On one reading, bike riding makes Copenhagen one of the healthiest cities in the world.
But Danes do not ride their bicycles everywhere because they are health nuts. Rather, they ride because they perceive that doing so is convenient. Deliberate engineering by forward-thinking decision makers many years ago ultimately created that perception.
Creating a healthy transportation system means accounting for people in addition to infrastructure and technology. And a funny thing about psychology is that people will consider an option convenient or otherwise desirable because they have been told to see that option as convenient or desirable.
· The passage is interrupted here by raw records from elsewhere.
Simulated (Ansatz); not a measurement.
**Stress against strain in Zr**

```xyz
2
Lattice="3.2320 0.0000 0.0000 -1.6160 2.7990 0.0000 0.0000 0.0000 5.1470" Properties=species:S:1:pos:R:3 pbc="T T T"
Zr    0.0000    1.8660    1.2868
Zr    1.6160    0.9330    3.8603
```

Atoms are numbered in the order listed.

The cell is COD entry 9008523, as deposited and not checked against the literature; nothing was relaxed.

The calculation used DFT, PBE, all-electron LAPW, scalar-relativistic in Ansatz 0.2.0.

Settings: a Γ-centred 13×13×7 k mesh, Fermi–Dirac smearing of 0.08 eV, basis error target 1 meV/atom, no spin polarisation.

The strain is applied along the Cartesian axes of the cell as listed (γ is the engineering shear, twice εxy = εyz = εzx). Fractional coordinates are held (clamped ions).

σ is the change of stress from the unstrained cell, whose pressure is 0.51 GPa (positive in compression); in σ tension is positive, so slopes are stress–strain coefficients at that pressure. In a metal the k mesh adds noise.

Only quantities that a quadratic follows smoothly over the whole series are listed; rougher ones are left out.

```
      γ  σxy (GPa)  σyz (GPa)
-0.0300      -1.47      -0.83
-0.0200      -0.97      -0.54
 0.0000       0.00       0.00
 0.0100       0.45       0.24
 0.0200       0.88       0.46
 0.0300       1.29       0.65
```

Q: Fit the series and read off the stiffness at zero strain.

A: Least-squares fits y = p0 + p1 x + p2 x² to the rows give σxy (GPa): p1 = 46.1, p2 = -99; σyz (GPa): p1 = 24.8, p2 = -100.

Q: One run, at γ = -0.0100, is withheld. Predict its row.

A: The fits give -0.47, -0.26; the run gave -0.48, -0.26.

For this reason, peer pressure, advertising, and an impulse toward self-gratification play roles in encouraging more bicycle use – or use of transportation options besides the drive-alone car in general.
People are creatures of habit and convenience. Which is fair enough – life is hard, so we try to minimize stress. Unfortunately, subjectively convenient transportation options are often unhealthy.
Some benefits of car ownership cannot be denied. Others, while illusory, are difficult to dismiss. Where the benefits are real, cities need to invest in infrastructure that makes other modes of transportation competitive. Where the benefits are debatable, they need to be debunked. For instance, the “freedom” of owning a car can be contrasted with taking on long-term maintenance costs and experiencing the daily headaches of traffic and parking, and the significant danger of car accidents.
I addressed the infrastructure investment issue in my last Mobility Lab article, suggesting smart roads and networked robot vehicles.
A simpler answer amounts to making it easier to ride, walk, and take public transit than to take a car. Designing a city to make bicycles, buses, trains, and sidewalks more convenient also demands ensuring that these sustainable modes of transportation are safe. Nothing kills a feeling of convenience as quickly as a sense of clear and present danger.
This is an issue of both infrastructure investment and attitude. Infrastructure needs to be specifically designed to be fit for purpose. For example, bicycles sharing roads and paths with cars and pedestrians is risky, especially when there is an emerging mode competing with an incumbent mode, leading to tension and conflict.